Let me post my comment here (with a little adding of references).
Firstly, some notation. If we have two measurable spaces $(E_1,\mathcal E_1),(E_2,\mathcal E_2)$ and I say that $f:E_1 \to E_2$ is a random variable (or measurable function) without preciselly stating with respect to which sigma fields, then I assume that it's $\mathcal E_2 / \mathcal E_1$ measurable (meaning $f^{-1}[B] \in \mathcal E_1$ for any $B \in \mathcal E_2$)
Definition. Let $(\Omega,\mathcal F,\mathbb P)$ be a probabilistic space, and let $(E,\mathcal E)$ be a measurable space. Consider random variable $X:\Omega \to E$ and some sigma field $\mathcal G \subset \mathcal F$. We say that $\eta:\Omega \times \mathcal E \to \mathbb R$ is a regular conditional distribution of $X$ with respect to $\mathcal G$ iff:
For all $\omega \in \Omega$, function $\eta(\omega,\cdot):\mathcal E \to \mathbb R$ is a probability measure on $(E,\mathcal E)$.

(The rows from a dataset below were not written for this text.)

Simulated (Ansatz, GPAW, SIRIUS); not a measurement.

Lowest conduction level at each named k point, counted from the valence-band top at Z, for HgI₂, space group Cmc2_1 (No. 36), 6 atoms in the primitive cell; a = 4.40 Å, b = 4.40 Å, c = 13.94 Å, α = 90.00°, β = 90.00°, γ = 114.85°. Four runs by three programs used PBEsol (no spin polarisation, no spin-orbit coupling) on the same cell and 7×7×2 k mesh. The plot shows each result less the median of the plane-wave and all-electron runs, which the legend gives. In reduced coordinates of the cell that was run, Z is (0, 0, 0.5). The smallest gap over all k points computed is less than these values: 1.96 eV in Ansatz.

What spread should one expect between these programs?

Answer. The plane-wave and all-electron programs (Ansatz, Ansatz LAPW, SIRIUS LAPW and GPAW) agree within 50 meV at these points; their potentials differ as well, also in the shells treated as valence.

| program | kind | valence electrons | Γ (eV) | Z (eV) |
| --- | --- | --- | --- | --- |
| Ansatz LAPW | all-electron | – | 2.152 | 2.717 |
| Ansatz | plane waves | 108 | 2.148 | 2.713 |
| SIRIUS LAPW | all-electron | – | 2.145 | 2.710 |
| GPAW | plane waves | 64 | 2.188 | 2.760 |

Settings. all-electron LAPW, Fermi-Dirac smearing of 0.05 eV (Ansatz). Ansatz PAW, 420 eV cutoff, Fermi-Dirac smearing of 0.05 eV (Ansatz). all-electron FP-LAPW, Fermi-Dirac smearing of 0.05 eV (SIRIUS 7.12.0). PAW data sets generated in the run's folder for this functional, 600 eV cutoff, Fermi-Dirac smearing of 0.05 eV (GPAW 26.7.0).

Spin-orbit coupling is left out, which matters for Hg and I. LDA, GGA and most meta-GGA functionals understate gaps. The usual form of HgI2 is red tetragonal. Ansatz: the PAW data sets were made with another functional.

For all $B \in \mathcal E$, function $\eta(\cdot,B):\Omega \to \mathbb R$ is $\mathcal G$ measurable
For all $B \in \mathcal E$, function $\eta(\cdot,B):\Omega \to \mathbb R$ is (a.s) equal to $\mathbb E[1_B(X) | \mathcal G] $
We're interested in case of $\mathcal G = \sigma(Y)$ for some random variable $Y:\Omega \to S$, where $(S,\mathcal S)$ is another measurable space. Note that in such case, $\eta$ is a good candidate to actually make sense of something like $X|Y$ (as far as I know, it's rather uncommon notation). Indeed, we can then identify $\eta:\Omega \times \mathcal E \to \mathbb R$ with $\xi:S\times \mathcal E \to \mathbb R$ in such a manner that $\eta(\omega,B) = \xi(Y(\omega),B)$. In other words, $\xi$ works as $\xi(y,B) = \mathbb P(X \in B | Y=y)$ (if we know how to make sense of the latter (*) - see below), when $y = Y(\omega)$.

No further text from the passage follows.